Manfrotto 709B Tabletop Tripod
The quest to find a compact, lightweight travel tripod can be an interesting one. There are a lot of "travel tripods" out there that frankly, aren't much better than their full-sized friends. They're still bulky, heavy and/or expensive and probably overkill for what we, as RF shooters - will likely ever need. If you swing a big DSLR and zoom lens, sure - you'll need something like those. But for us, there has to be a better way!
Thus the "tabletop tripod." They compromise on one very important aspect; the legs. They're named so because they must essentially be used on a table, mailbox, wall or some other object as the legs merely serve to stabilize a ballhead, basically. They have very short legs that fold out to form the tripod; some 5-8" in length. You'll need to decide if this very important difference will work for you or not. If you plan to shoot meadows of flowers and scenic landscapes in a far-off land - these probably won't be of much use to you. But if you're traveling to a more "table-rich" locale, such as a city or Disney World... A tabletop tripod might be just the ticket!

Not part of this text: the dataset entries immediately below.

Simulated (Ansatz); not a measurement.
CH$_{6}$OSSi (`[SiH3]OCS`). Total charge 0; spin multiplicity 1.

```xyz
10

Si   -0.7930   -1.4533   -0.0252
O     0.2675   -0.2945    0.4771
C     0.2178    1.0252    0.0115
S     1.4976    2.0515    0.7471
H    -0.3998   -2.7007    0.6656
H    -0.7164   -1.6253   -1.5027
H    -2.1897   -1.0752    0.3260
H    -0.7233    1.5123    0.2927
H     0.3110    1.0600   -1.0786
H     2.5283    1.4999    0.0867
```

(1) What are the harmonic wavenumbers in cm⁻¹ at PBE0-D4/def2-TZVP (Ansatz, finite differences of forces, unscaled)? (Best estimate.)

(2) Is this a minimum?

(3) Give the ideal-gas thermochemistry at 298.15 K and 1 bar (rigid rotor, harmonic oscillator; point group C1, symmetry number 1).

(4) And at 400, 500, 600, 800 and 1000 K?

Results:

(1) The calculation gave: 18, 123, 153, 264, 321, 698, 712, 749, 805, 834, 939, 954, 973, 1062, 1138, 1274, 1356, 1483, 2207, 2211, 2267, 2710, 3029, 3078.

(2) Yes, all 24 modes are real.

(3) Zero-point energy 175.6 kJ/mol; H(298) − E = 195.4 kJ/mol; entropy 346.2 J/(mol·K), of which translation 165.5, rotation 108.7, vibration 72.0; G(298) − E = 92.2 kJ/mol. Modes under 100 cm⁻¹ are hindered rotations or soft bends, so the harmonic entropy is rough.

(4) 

As luck would have it, Leica makes such a tripod. It's very highly regarded as well-built and stable. The downside is finding one complete with the ballhead and they tend to be rather expensive - around $110 without and just over $300 complete. The legs are a bit of a unique design in that they are always in the spread position, but rotate around the central shaft. When collapsed, you have a somewhat awkward shape to contend with. It's also somewhat tall:
On the lower-end of the scale you have those really tiny, pocketable tripods. They work very well - for a Point-and-Shoot. Those with flexible legs won't hold the weight of an M safely and even those with fixed, or rigid legs aren't very safe. Joby Gorillapods, appropriately sized - make a potential solution, if somewhat inelegant. Best to leave these types for other uses.
The Manfrotto 709B
Then there's the Manfrotto (Bogen) 709B tabletop tripod. It's a scaled-up version of the mini tripod with fixed legs, in a very stable platform that can easily handle an M with even a heavy lens attached. It's made of aluminum and has strong, single-section legs that fold out, much like a traditional tripod; however there are no joints and nothing to extend or lock. Unlike the Leica version, when the legs are "collapsed" (towards the center, for storage) the entire unit is straight - and being made of aluminum, extremely light. Fantastic format to stash in a bag or lash on with a loop. It weighs a mere 6.4oz.
The tripod comes with a decent ballhead that locks solidly in place in any position. The mount post is a 1/4-20 thread (which matches the M) and the round platform/plate turns on it - allowing you to snug it up tightly to the camera. There is a notch in the ballhead socket to swing the camera fully sideways in a portrait orientation. Just like you'd expect from a basic ballhead - this one works the same. It can hold up to 4.5lbs, which easily covers an M with even a Noctilux mounted.
The problem is that the tripod is too short to hold a camera with centrally-located tripod threads (like the M8/M9) in full portrait orientation and further complicated by the need to lean it out over a leg for stability. Therefore, unfortunately - this tripod limits you to a relatively landscape-oriented position on such cameras. You can still tilt it pretty far, but portrait orientation is out. Full stop. It works great on M7 and older film bodies, the Zeiss Ikon and Voigtländer Bessa cameras however.
As mentioned above, where it differs from the Leica version the most is in overall height. The Manfrotto is not as tall, whereas the Leica version has a little bit more height to it. It's not a huge difference (about 4") and if anything, the Manfrotto might be a tad more stable because of it, lighter in weight and smaller to carry. It stands at a minimum/maximum height of 4.3" overall (the Leica, by comparison - stands at 7.8" tall). Folded up, it's 7.9" including the ballhead. Since it's lower than the Leica version, composing and focusing through the viewfinder isn't quite as easy.
The tripod comes in black and silver versions; black being denoted by the "B" in the the part number (e.g. 709B), though it seems hard to find a silver version.
The Manfrotto 709B tabletop tripod is small, light and inexpensive - coming in at under $40. It's not very flexible and does require something to stand it on, but will provide you with a very stable platform for your camera if you can live with this. Similar in function to the Leica version, but much cheaper and more travel-friendly - with the downsides that it doesn't work with the M8/M9 in portrait orientation and might be a little trickier to focus/compose with since it's lower. They're quite common and can be found from a variety of retailers as well as by auction.